BRATTLEBORO — The talk by cartoonist Edward Koren — the Vermonter who draws fuzzy-beaked creatures for The New Yorker magazine — was proceeding oh-so-decorously when peer and fellow panelist Jeff Danziger, listening to inquiry upon inquiry about line and form, interjected.
“I hate these questions,” the part-time Dummerston resident said. “We have this wonderful country, and Trump and his people are bastards. They are the worst people on earth. They make life better for themselves and …”
By the time Danziger punctuated his point with a polysyllabic curse word that shamed all its four-letter cousins, the moderator sought refuge by calling on the one person raising a hand amid the otherwise applauding crowd.
“Can we find out from Mr. Danziger,” the attendee asked, “how he really feels?”

And so it went at “Seriously Funny,” an exhibit of Koren work curated by Danziger now on display at the Brattleboro Museum and Art Center. At first glance, the two New York City natives turned New England-based national cartoonists have much in common. But pair them in front of an audience of 100 locals Thursday night, and plenty of differences emerged.
“The hardest thing to do in cartooning is to be so unique people say there’s nothing else like that,” Danziger said upon introducing Koren. “Ed’s style is so distinctive and his sense of humor is so sly and subtle.”
Koren demonstrated that through both his art — he gladly took a spectator’s sketchpad and scribbled — and his gentle, smiling demeanor.
“I’m kind of a Luddite — I need the touch of a pen or pencil on paper,” the Brookfield resident said. “When I moved here, I would take my drawings to the railroad station in Montpelier to go out overnight. Now Capitol Copy scans them in a second. But waiting for the train with its horn and watching the man put them on the baggage car … there’s no press of the button that can reward one in the same way.”
Danziger, for his part, opened with a joke understood by many in signal-starved Vermont: If someone’s cellphone interrupts the talk, he said, could that person share the well-wired carrier’s name?
The political cartoonist then spoke of trading his pencil eraser for Photoshop.
“I do two cartoons a day,” he said, “what with the Trump administration …”

While Danziger was happy to graphically elaborate, Koren let his grin do the talking. When one person asked if the current political climate “invaded your psyche so sometimes you can’t work,” for example, Koren simply nodded yes.
“As our recent election has shown, there’s a rural and urban disconnection, and a lot of us have tried to bridge that,” said Koren, who holds a Master of Fine Arts degree yet also is a quarter-century member of his town’s volunteer fire department.

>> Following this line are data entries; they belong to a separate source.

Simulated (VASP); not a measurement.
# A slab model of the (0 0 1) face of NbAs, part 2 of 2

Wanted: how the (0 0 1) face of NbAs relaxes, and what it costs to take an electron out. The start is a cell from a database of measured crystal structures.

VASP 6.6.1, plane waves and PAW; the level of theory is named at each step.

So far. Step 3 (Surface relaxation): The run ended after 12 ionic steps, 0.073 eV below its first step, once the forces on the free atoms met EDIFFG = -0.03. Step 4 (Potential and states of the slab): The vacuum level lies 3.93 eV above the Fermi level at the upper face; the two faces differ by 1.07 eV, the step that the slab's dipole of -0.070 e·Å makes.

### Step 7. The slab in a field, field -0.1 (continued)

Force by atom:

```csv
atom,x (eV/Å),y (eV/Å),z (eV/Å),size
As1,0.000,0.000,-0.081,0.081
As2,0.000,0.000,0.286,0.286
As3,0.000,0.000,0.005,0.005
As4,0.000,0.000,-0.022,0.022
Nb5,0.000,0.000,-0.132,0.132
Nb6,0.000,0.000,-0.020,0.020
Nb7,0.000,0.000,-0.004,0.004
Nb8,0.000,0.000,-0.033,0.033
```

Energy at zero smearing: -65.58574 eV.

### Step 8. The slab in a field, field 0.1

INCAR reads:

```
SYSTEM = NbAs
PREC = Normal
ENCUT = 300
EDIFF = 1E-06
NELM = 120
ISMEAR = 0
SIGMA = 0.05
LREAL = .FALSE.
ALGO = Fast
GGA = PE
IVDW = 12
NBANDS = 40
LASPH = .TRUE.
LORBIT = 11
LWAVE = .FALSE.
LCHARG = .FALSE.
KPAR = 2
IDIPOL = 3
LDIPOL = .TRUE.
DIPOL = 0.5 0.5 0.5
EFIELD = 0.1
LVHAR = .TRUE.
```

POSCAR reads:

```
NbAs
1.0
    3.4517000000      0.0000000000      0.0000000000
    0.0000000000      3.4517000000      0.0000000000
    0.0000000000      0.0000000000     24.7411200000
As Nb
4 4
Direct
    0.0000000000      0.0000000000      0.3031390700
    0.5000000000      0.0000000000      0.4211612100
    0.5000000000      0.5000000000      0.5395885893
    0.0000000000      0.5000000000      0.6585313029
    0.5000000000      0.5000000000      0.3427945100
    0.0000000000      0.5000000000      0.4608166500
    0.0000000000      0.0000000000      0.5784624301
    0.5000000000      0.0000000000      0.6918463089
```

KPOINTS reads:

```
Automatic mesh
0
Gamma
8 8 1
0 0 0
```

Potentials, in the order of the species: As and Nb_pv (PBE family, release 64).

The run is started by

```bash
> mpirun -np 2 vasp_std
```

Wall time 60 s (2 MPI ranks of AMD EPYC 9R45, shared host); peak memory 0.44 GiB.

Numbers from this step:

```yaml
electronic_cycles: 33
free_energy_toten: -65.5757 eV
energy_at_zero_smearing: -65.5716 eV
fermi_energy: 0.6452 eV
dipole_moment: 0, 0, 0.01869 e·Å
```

Someone else asked if the cartoonist ever had a drawing not quite work.
“Always,” Koren said.
What do you do?
“I erase,” he said.
“Seriously Funny” is set to run until June 18, with more information available at the Brattleboro museum’s website, www.brattleboromuseum.org.
Visitors not only can see Koren’s past art but also possibly find themselves in a future drawing. As he concluded about inspiration: “It’s noticing, it’s thinking, it’s watching, it’s hearing. I’ve heard lots of things in my earshot that have turned into wonderful comment on how we all live.”